Monday, July 24, 2017

"Intentional Interruption: Breaking Down Learning Barriers to Transform Professional Practice" by Steven Katz and Lisa Ain Dack

This isn't one of those books trying to sell a particular educational idea as much as it is about saying most initiatives don't work.  And they don't.  The slim treatise (93 pages) maintains a few absolutes.  1) Professional Development must create permanent change in order to be considered successful.  2) Human beings are hard-wired not to think deeply and to change how they operate.  3) A significant challenge to PD is that many do not take enough time to understand the problem before jumping into action, which results in a lot of action but not results.

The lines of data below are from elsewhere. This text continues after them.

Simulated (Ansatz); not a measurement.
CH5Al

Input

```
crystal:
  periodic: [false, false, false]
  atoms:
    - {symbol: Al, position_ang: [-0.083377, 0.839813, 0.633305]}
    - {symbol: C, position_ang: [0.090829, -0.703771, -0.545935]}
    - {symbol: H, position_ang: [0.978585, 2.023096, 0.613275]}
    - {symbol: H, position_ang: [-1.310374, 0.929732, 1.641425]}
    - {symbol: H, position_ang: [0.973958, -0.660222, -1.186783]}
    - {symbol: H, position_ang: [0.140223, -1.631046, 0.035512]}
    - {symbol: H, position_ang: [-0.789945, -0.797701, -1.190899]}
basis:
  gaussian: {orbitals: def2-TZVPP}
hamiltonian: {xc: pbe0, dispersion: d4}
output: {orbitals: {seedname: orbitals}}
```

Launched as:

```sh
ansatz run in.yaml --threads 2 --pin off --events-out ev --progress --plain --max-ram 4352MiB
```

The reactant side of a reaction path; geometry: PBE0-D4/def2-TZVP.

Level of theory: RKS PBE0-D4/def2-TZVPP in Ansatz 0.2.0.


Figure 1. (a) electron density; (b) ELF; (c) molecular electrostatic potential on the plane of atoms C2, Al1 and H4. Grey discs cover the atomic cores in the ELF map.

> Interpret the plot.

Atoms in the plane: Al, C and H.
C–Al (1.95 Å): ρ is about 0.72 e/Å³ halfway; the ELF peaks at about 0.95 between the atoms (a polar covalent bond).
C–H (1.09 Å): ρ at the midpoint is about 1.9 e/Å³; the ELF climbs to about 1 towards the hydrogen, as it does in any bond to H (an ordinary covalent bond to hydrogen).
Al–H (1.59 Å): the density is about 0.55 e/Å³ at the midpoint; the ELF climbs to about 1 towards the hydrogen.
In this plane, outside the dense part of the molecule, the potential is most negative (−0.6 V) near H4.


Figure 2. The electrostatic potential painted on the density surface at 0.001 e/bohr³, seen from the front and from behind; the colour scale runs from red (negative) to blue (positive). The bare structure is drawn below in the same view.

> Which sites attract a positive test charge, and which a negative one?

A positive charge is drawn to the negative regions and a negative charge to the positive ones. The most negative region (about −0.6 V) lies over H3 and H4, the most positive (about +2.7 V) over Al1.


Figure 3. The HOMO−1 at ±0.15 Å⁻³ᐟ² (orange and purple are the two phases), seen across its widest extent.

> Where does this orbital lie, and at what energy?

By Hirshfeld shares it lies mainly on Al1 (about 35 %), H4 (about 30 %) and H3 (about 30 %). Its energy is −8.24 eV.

The authors aren't wrong.  They make their point in clear, clean points which are interesting if not incredibly engaging.  The book reads like a TED Talk.  Lots of quick, pithy points with a strong example here and there.  Thankfully, because of the nature of the topic there aren't a lot of graphs, charts, etc.  The one drawback is a lot of repetition.  They tell you what they are going to tell you in the Preface, then they tell you again what they are going to tell you in Chapter 1, then repeat the whole thing at the beginning and end of each chapter.  (It made for fast reading when you realize you can kind of skip the opening and closing section of each paragraph).  Worth the time to read it but could also get the gist from a well-crafted Powerpoint.